“I hope I have contributed in some small way” : Peter Grav reflects on a twenty-year-long career at the Graduate Centre for Academic Communication

Peter Grav has spent the last twenty years of his career teaching graduate students how to advance and refine their arguments – in writing. Now those two decades of teaching and mentoring are coming to a close as he retires from the School of Graduate Studies.

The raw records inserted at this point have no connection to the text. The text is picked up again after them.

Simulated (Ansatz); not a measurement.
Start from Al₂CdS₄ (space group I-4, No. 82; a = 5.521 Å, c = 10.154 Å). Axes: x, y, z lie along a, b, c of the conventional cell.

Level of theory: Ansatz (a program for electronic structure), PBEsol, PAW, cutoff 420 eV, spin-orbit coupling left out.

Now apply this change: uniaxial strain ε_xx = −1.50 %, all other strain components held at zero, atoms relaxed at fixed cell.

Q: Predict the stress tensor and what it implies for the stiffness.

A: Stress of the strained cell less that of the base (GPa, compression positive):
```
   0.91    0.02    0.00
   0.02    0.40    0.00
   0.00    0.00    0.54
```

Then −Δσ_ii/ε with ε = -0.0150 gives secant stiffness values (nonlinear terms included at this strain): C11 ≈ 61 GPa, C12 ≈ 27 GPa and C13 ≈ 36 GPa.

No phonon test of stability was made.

As an Associate Professor (teaching stream) and full-time faculty member at the Graduate Centre for Academic Communication (GCAC), Peter has taught hundreds of students how to plan, structure, write, and revise research articles, grant proposals, and oral presentations. He’s had an unconventional road into the academy, having pursued a career as an electronics salesman before attending university in his mid-thirties. But persuasion and patience, gained from that first profession, have come in handy. “By the time students enter graduate study, they’re expected to know writing in a variety of genres and argumentation at a sophisticated level,” says Peter. “But it takes time to learn those skills, especially if English is your second, third, or even fourth language.”

“I feel like I made a difference,” he says of his time at the GCAC, where he started as a teaching assistant in 2001. “It was tangible. Ultimately, what I’m proudest of is helping people who are doing extremely important work. I hope I have contributed in some small way to the dissemination of all the brilliant research that goes on at U of T – be it in Engineering, Art History, or Epidemiology.”

Over the course of his decades-long career, Grav has been responsible for some of the GCAC’s most popular courses and curricular innovations. “Understanding the Research Article,” a course he created early on in his tenure, continues to be a mainstay of the GCAC’s offerings. In fall 2021, the Centre’s symposium for international graduate students, which Grav has co-taught for a number of years with his long-time colleague Rachael Cayley, had 198 registrants. And for many years now he has run the popular “Research Article Bootcamp,” a two-day opportunity that offers graduate students blocks of dedicated time to do the one thing they really need to do – write.

His colleagues are quick to remark on his deep commitment to his craft and his students. “He is someone who really enjoys the company of his students and goes the extra mile for them,” says Dr. Jane Freeman, who as Director of the Graduate Centre for Academic Communication, has worked alongside Grav for the duration of his career at SGS. That extra mile involved extensive research into citation practices in different disciplines that aimed to understand how authority was established through paraphrasing and direct quotations. Grav has also published research articles on teaching academic writing to students who speak English as a first language and to students who speak English as a second or other language. But what he’s most proud of is the book he published in 2008 with Routledge – Shakespeare and the Economic Imperative: “What’s aught but as ‘tis valued?”

Dr. Rachael Cayley, an Associate Professor in the teaching stream and Grav’s long-time colleague, says she has always admired his work ethic. “He has never stopped working on becoming a better teacher,” she shares. “His vocation as a teacher is central to who he is. I think our students will miss him greatly.”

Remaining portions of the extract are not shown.